How to simplify calculation of this gradient

least squaresmultivariable-calculusvector analysis

Goal: Given $f(\alpha) :=\dfrac{1}{2} \|y-X\alpha\|_2^2$ I want to show that $\nabla f(\alpha)=0\iff X^T X\alpha = X^T y$ where: $X\in\mathbb{R}^{n\times p},\alpha\in\mathbb{R}^p,y\in\mathbb{R}^n$.

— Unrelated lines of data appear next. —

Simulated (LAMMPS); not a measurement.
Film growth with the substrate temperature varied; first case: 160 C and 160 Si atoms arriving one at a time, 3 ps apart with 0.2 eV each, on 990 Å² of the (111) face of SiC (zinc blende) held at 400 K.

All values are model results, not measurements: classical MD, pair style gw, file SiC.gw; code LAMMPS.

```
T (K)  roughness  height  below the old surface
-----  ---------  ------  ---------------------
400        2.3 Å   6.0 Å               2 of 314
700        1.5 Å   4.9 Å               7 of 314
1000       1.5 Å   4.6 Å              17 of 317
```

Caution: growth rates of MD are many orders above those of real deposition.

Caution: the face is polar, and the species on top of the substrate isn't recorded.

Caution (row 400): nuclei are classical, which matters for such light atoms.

If I compute the gradient according to definition I have no problem showing this. But in the lecture the professor is using some gradient/vector propreties as shortcuts and I want to be able to recognise and use them as well. But when using shortcut my solution is wrong by a transposition and I want to know why it fails. Here are the steps:
$$ \nabla f(\alpha) = \frac{1}{2}\frac{d}{d\alpha}\Big(\|y\|_2^2-2y^T X\alpha+\alpha^TX^TX\alpha\Big) $$
I know that $\dfrac{d}{dx} x^TAx = (A+A^T)x$ so $\dfrac{d}{d\alpha} \alpha^TX^TX\alpha = 2X^TX\alpha$ since $X^TX$ is symmetric. Also $\dfrac{d}{d\alpha} \|y\|_2^2= 0$ goes by itself. The error lies in the last gradient calcul I have to do. Here's what I've done:

Since for $x\in\mathbb{R}^p$ $\dfrac{d}{dx} (x) = E\in\mathbb{R}^{p\times p}$ the identity matrix, then: $\dfrac{d}{d\alpha} 2y^TX\alpha = 2y^TX\cdot E = 2y^TX$. It leads to the result:
$$ \nabla f(\alpha)=0\iff X^T X\alpha = y^T X$$
Which is false by a transposition, the dimensions are not matching so it doesn't really make sense. So question is: Why doesn't my shortcut work in this case, and in what other easy way can I make this work ?

Note: The same problem arise when I consider $f:\mathbb{R}^n\to \mathbb{R}$, $f(x) = (1,\dots,1)\cdot \begin{pmatrix}x_1\\ \vdots\\ x_n\end{pmatrix}= x_1+\cdots +x_n$. Obviously $\nabla f(x) = \begin{pmatrix} 1\\ \vdots \\ 1\end{pmatrix}\in\mathbb{R}^n$. But using the same shortcut as above we have:
$$ \frac{d}{dx} \big(\;(1,\dots,1)\cdot \begin{pmatrix}x_1\\ \vdots\\ x_n\end{pmatrix}\;\big)=(1,\dots,1)\cdot E_{n\times n} = (1,\dots,1)\in\mathbb{R}^{1\times n} $$
Same, nearly the right answer but not quite.

Best Answer

$\def\p#1#2{\frac{\partial #1}{\partial #2}}$ Explicit use of the inner (dot) product is one way to avoid the transposition error.

Define the vector $w=(X\cdot a-y),\,$ then write the function in terms of this vector and calculate its gradient. $$\eqalign{ f &= \tfrac 12w\cdot w \\ df &= w\cdot dw \;=\; w\cdot(X\cdot da) \;=\; (X^T\!\cdot w)\cdot da \\ \p{f}{a} &= X^T\!\cdot w \;=\; X^T(X\cdot a-y) \\ }$$ Taking the transpose of a matrix is never an issue, but anytime you find yourself taking the transpose of a vector, proceed with caution. Rewriting the equation using dot products is one fool-proof method. It forces you to arrange the expression on each side of a dot product into dimensionally compatible forms.

Another fool-proof method is to use dyadic products, while very complicated expressions often require index notation for a solution.